Another fundamental supporting pillar of the mainstream belief system is that the coercive nature of government is a necessity beyond question. Yet if we consider it immoral to use force face to face with each other as a principle of behaviour, why do we allow this principle to be reversed for the actions of institutions and governments? How can be it be morally consistent and ok for any institution to coerce any man or woman? The answer, of course, is that it can’t be and it isn’t. Force is immoral whoever or what ever institution uses it.
Few people question the morality of the way government is paid for by taxation. Yet when we genuinely examine this concept, when we truly want to understand its true nature, we can see that it is theft! Obtaining consent by threat of fines or jail time does not alter the immorality of taking money by force. In the Matrix people simply dismiss this as an unfortunate necessity and promptly avoid thinking about it anymore.
This is the Matrix – the unquestioning acceptance of ideas as given, as not to be questioned. It is not surprising therefore, that young people grow up learning that force gets things done and that coercive means justify allegedly desirable ends. Presto, we raise human beings who speak the language of coercion. If we add to this the frustration and disenfranchisement that these young people experience, if we consider that they have little to no hope of achieving the rational goals of home ownership and reasonable wealth accumulation, it’s unsurprising that aggression and violence erupt in one form or another among people so raised.
Now lets take the red pill and step outside the Matrix for just a moment. Remember, don’t get lost down any rabbit holes, aim for a 30,000 foot overview – look to see the bigger picture.
Outside the Matrix – the seeds of a peaceful world
Some may simply call it being open minded, but however you look at it we have to address our core assumptions about what is acceptable, what is moral, and what is likely to result in peace. By doing this mental work and choosing to put the non-aggression principle at the heart of everything we do, we can begin to see the glimmer of a peaceful world outside the Matrix of conditioned acceptance.
You don’t have to be particularly intelligent to think your way out of the box. The main qualification is a strong desire to know the truth. In order to leap from a soft and comfortable world of ignorance into the uncertain and challenging (yet rewarding) world of searching for truth, a self-initiated kick start is required. Deciding that one wants to know can only come from within. It is vital to appreciate that switching ourselves on cognitively is the source of all our power. Human consciousness is volitional. The essential prerequisite for a successful life is to decide to get into the driver’s seat of our mind – because the mind is the manager of our life.

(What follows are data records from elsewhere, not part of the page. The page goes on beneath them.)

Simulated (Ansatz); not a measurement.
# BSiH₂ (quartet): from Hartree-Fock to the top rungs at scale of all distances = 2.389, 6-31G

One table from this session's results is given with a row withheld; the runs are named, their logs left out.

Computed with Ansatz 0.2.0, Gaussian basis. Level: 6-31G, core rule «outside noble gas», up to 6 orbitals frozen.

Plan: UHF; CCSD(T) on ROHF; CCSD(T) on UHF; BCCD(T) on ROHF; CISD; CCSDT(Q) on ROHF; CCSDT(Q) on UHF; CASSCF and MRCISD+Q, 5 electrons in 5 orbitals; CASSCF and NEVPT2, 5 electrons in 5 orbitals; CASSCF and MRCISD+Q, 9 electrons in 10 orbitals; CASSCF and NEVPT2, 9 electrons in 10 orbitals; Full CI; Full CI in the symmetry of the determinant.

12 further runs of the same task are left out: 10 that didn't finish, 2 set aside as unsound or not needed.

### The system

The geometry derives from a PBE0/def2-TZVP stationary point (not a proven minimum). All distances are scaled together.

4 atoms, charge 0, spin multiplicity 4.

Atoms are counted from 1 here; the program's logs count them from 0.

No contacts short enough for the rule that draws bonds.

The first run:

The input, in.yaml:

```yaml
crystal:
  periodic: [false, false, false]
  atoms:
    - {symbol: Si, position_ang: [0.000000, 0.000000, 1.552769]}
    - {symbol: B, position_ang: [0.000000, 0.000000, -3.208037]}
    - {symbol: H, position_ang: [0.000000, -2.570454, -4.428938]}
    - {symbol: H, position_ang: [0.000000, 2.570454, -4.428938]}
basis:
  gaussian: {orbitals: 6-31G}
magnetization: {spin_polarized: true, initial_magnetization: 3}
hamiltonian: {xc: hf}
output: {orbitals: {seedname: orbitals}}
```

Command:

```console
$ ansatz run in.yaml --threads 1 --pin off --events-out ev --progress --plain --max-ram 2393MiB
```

The case for peaceful parenting and the reasons to avoid coercion in the raising of children is straight forward and almost self-evident if we stop to consider the arguments from a non-defensive place. Perhaps discussing how to raise children it isn’t everyone’s niche, yet for peace to prevail men and women must cease to speak the language of coercion and force that they learned in their childhood. We cannot consistently claim to want peace yet also not be interested in this issue! Parenting must change. Smacking children must end. Authoritarian parenting must give way to reasoning with negotiation, persuasion and demonstration. A slightly more challenging path perhaps, but clearly the road to peace.
The moral case against coercive schooling is similarly persuasive, as well as the case for more effective learning through voluntary engagement of interest, harnessing curiosity and a contextual desire for knowledge. Institutions of learning do have their place but the basic self-education required by everyone is easily attainable without the need for compulsory attendance schooling.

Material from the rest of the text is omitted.